"She had long, swinging black hair and Hector guessed she was Vietnamese." - From "The Slap", Christos Tsiolkas
"'It's alright, Ecttora,' his mother answerd in Greek, kissing him on both cheeks, two large bowls of salad in her hands. 'We are not barbarians or English to bring nothing to a barbecue.'" - From "The Slap", Christos Tsiolkas
"The combination of a model's body and a wog woman's style - the teased dyed hair, the long painted nails, the too bright make-up - made people think she was a bimbo." - From "The Slap", Christos Tsiolkas
I don't understand. Patrick White could do it. Tim Winton does it. Helen Garner does it. And in the visual arts, Paul Cox did it. And Nolan and Drysdale ... That is, produce a work of art that anyone could enjoy and which was, as it happened to be, Australian.

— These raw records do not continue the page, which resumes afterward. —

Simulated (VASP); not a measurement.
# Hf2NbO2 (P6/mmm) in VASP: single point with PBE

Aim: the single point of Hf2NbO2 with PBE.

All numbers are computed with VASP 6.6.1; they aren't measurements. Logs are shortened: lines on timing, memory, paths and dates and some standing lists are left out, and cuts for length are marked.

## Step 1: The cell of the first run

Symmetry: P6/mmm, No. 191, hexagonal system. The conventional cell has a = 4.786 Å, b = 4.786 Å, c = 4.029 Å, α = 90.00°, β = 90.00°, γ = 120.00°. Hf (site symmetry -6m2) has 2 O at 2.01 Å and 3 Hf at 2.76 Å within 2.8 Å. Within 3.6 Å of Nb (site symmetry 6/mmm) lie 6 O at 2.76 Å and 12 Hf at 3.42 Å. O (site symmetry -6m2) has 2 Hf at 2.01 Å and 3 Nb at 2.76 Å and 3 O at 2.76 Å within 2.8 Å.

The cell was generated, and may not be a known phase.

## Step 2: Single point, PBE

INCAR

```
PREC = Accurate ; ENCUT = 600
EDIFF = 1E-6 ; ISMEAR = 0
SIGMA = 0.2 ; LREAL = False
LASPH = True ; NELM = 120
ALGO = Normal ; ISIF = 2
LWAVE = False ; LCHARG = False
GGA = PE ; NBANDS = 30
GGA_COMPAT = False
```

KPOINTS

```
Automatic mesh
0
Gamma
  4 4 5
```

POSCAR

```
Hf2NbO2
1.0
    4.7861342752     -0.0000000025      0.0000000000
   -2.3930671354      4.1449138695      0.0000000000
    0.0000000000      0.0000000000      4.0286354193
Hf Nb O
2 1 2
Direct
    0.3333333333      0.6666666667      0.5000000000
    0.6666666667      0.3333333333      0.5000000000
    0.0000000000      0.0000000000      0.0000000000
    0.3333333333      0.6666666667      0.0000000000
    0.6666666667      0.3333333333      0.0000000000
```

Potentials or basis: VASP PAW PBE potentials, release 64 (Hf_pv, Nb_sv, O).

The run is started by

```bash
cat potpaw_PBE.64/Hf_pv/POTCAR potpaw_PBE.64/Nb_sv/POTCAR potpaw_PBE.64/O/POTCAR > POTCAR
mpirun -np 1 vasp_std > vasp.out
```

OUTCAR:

And it seems today - from FOX advertisements to literature, that the Australian "cultural cringe" is alive and well. But now the 'Cringe' taking on a new form, and instead of being apologetically Australian, it is "oi oi oi we are AUSTRALIAN." In bold print. Accompanied by shouting.
At the bottom of the heap are the Fosters ads. "Australian for board meeting" is the caption for a photo of a few surfers at Bells Beach. Very funny I don't think. There's a whole series of "Australian for" something. Australians for sex, Australians for backpacking. A man is shown passed out in a bar with several dozen empty cans. "Australian for designated driver." A woman is shown at the beach, wearing only bikinii bottoms - "Australian for prude." And so on.
Up a rung. Steve and Bindi Irwin. So Australian it is coming out their ears. But what sort of Australians? Cartoon Australians in a cartoon Australia. A glib advertisement Australia. Crikey!!!
One level up from Steve Irwin are movies such as Ben Luhrman's "Australia". Best summed up by a true Australian, writer and raconteur, Barry Dickens. "Each scene possesses its secret gaucheness and unmeant hilarity. The story is rubbish. The meaning is beyond analysis.
When Jack Thompson is run over by bulls and makes a tragic incomprehensible speech, he speaks really for all of us. Australia is our stupidity made vaudeville and our history slapstick."
But let's move up yet another notch. To "the top of the heap. 'A'-number one". To the novel "Slapped" by Australian writer Christos Tsiolkas.
"Slap" portrays social and sexual relations in present-day Melbourne. It is long-listed for the 2010 Man Booker prize. I just had to buy it, especially as it was available in the Kindle edition. I hate the smell of dead-tree books in the morning.
Well, what can I say? I have not finished it, but it starts off with a barbeque in the Melbourne suburb of Northcote. Northcote was once populated by working class Australians and immigrant Greeks. In the 1980's it started to become "gentrified", to use an American term. I've forgotten the Australian one.
And who comes to the barbecue - which is held by the second generation Greek Australian protagonist Hector, and his Indian-Australian wife, Aisha? First to arrive are Hector's parents, with heaps of food - "eat, eat ...". Then Bilol an aborigine recently convertd to Islam.
No sooner has Biliol has refused a beer, than Dedj and Leanna turn up. Dedj hugs Manolis - Hector's dad - "in the Balkan way". Anouk and Rhys arrive. I'm not sure where they are from but one of them is gay. Aisha brings out samosas. There is plenty of moussaka. And then along comes Gary, a working class ocker who is intent upon arguing with the trendies about the virtues of state-run schools.
Guest Rhys is familiar to a number of the other guests as he currently has a part in a local soap opera. Gary, the philistine working class ocker, is riled by Rhys's very existance and notes that he's wearing a casual but expensive fine cotton cowboy shirt, and black jeans with a confederate buckle belt.
"You shot a man in Vermont, eh? Just to watch him die," says Gary.
Possibly the best line in the book. And yes maybe, just maybe, for this alone Tsiolkas deserves to be long-listed for the Booker.
But the plethora of references to multi-culturalism - Greeks, Slavs, Indians and the obligatory aborigine - and what's more, an aborigine converted to Islam ...
Come off it. I've lived in Northcote.
But now I come to think of it ...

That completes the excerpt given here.